A Report So Stupid Only a “Thought Leader” Could Have Written It

The week before last, Deloitte – that redoubtable home for “Big Thinking” management consultant types who are nevertheless not big-enough-thinking for McKinsey – released a paper entitled The Intelligence Revolution: Future Proofing Canada’s Workforce.  To call it as dumb as a bag of hammers would be deeply unfair to hand tools.  Do you remember Otto, Kevin Kline’s character from A Fish Called Wanda?  The one who thought he was an intellectual despite his evident vacuity?  This paper is the literary embodiment of Otto.

Let’s ignore the merely puzzling infographics, like this one where the visual bears no possible relationship to the underlying data.

And let’s also ignore the graphics, which imply that  the “Workforce-ready Canadian” looks like one of the aliens from the movie Mars Attacks! but who knows, really?

Let’s go straight to the graphic meant to show that EVERYTHING IS CHANGING AND WE MUST ALL CHANGE TOO LIKE RIGHT NOW.

 

Ok so if I understand Deloitte correctly, “what is really happening” (honestly, who titles a graph that way?) is the following:

  • On the x-axis, “today” is as far from the 2010s as the 2010s were from the 2000s.  That is to say, we are sometime in the 2020s.  Or possibly this paper comes from the future, I’m not sure.
  • “Technology” never made into this decade, having asymptotically approached a rate of infinite change about ten years ago (or twenty if in fact we are in the future).
  • Deloitte for some reason thinks it can be taken seriously while producing graphic atrocities that would get failing marks in 8th grade social studies

Did I mention that the Government of Ontario actually paid money for this?  From the production values I’m guessing it was well into six figures.

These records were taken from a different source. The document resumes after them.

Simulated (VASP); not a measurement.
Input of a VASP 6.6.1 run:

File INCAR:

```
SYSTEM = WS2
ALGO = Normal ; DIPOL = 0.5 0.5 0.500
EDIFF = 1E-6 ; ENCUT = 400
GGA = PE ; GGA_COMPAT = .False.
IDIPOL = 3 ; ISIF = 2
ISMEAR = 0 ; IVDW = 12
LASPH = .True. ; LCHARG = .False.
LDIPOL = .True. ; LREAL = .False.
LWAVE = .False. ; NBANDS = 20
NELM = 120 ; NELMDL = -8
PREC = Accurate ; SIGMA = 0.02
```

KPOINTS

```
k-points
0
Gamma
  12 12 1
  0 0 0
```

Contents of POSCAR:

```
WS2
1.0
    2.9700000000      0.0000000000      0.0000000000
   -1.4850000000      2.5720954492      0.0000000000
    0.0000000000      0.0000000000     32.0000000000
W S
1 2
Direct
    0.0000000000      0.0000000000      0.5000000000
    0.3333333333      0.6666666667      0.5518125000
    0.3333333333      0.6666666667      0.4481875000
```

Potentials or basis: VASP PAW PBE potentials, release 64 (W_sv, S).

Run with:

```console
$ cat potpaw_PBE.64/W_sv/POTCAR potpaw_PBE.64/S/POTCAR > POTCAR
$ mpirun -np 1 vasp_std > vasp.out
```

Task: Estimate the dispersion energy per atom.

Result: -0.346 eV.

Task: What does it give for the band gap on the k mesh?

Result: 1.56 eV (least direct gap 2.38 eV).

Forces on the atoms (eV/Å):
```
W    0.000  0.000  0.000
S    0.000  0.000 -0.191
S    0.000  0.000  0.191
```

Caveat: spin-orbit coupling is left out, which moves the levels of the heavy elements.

Anyways, after a whole bunch of unconvincing “this time is different” waffle, the report goes on to classify all workers into one of nine categories, such as “protectors” (health & some social services, plus police), “influencers” (including the classic job category “incubator relationship manager”), “Innovator”, “Integrator”, “Performer”, and so on and so forth.  I am genuinely unsure what this typology is in aid of because it doesn’t translate into policy and doesn’t figure in the report’s actual recommendations, but I guess it looks pretty and was sitting on someone’s metaphorical shelf at Deloitte, so they threw it in.

And finally we have the conclusions, helpfully segmented into what governments/businesses/individuals can do.  Among the incredibly helpful ideas here are “Adopt a bold, focussed approach to capitalize on Canada’s strengths” (which seems to mean “superclusters” plus some odd notion of “competitive federalism” which could only have been written by someone who has literally no idea how Canadian federalism works); also, there is a recommendation to “reimagine Canada’s education system” which is exceeded in its vapidity only by its superficiality.

Curious what kind of intense research Deloitte did to come to these conclusions?  Well, there’s a list of interviewees at the back, which is actually quite hilarious.  Roughly half of the “experts” interviewed are Deloitte employees, and most of the rest work within a five-block radius of Queen’s Park (U of T, Ontario Public Service, MaRS, etc).  This strikes me as an extremely narrow sample, vulnerable to herd mentalities and group think, but hey I guess if you’re inside the bubble none of that matters.

Again, the Government of Ontario actually paid money for this.

I could go on, but you get the picture. It is a terrible document which should not occupy a moment of anyone’s time other than as a cautionary example of form over substance. The problem is that it is pitched at Ministers with pretensions of being on the cutting-edge of economics and social policy but who in fact have very little grounding in either (I can think of a few who match this description, I’m sure you all can too).  And if the metric of success of a document like this is “can I get people in positions of power to swallow this bilgewater and give me more contracts to follow-up on the ideas contained herein”), then I worry that this might be a very successful document indeed.

Anyways, this isn’t the first piece of buzzword-laden charlatanry about the future of the labour market produced by a big consulting form and it certainly won’t be the last.  Just remember: when a consultant starts talking about “exponential change”, hang on to your wallet.